It’s been three years since the Maguindanao Massacre and there has been no justice.
58 people were killed: Relatives, lawyers and supporters of the Mangudadatus—the Ampatuan’s political enemies—as well as journalists. Andal Ampatuan, Sr. allegedly ordered the massacre to prevent his political rival, Esmael Mangudadatu, from running for governor of Maguindanao in the 2010 elections.
The recent development in the case is the offer of a settlement. This will make the lives of 58 people worth at least 50 million pesos. Besides placing a price on the lives of the victims, the settlement will also require that the victims’ families sign an affidavit to implicate Mangudadatu in the massacre. It is important to note that Mangudadatu lost his wife and other relatives to the murder.
Despite Malacañang’s recent attempt to quell the public’s fear that prosecutors will accept the settlement, the very fact that there is a settlement offer in one of the most infamous cases in recent Philippine history is distressing. It is imperative, however, to examine the reasons of victims’ families for considering a settlement in the first place.
They are facing a stalemate.
It is nothing new to say that the Philippines’ justice system is weak. For example, the trial for the Vizconde massacre of 1991 occurred four years after the murders. The judge’s decision was given nine years after, in 2000. And a full decade later, the Supreme Court acquitted nine of the accused. This was despite previous guilty judgments from the lower court and Court of Appeals.
The government has done nothing concrete to give justice to the victims and their families of the Maguindanao Massacre. Many have already lost faith. What’s worse is that, in the wake of the gruesome murders, the victims’ families did not only lose loved ones; they lost breadwinners, too.
With each passing day of delayed justice, the families are left to deal with meeting their daily sustenance on their own. While it is deplorable that 58 lives were lost in what is allegedly a political attack, the domino effect of the massacre is even more unforgivable.

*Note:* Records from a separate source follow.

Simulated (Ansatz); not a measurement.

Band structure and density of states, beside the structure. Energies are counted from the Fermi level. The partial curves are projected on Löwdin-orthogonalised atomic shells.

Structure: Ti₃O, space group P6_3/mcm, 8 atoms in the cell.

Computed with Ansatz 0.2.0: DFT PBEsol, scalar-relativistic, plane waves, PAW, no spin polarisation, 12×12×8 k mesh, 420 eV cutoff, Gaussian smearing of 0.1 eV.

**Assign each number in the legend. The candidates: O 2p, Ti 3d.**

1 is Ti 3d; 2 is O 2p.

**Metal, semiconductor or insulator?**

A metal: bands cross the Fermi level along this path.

That said, can the families of the victims be blamed if they would rather settle with the Ampatuans than continue scraping by? The issue of settlement is not just about slow investigation proceedings. The victims’ families are in the middle of a chess game played by the forces that have long plagued Philippine society: Poverty and injustice.
The victims’ families are dangling helplessly on invisible strings, with each move either sending them deeper into poverty or further prolonging their wait for justice to be served. And though this is an act that is far from reaching its end, we must question how these families can ever truly win.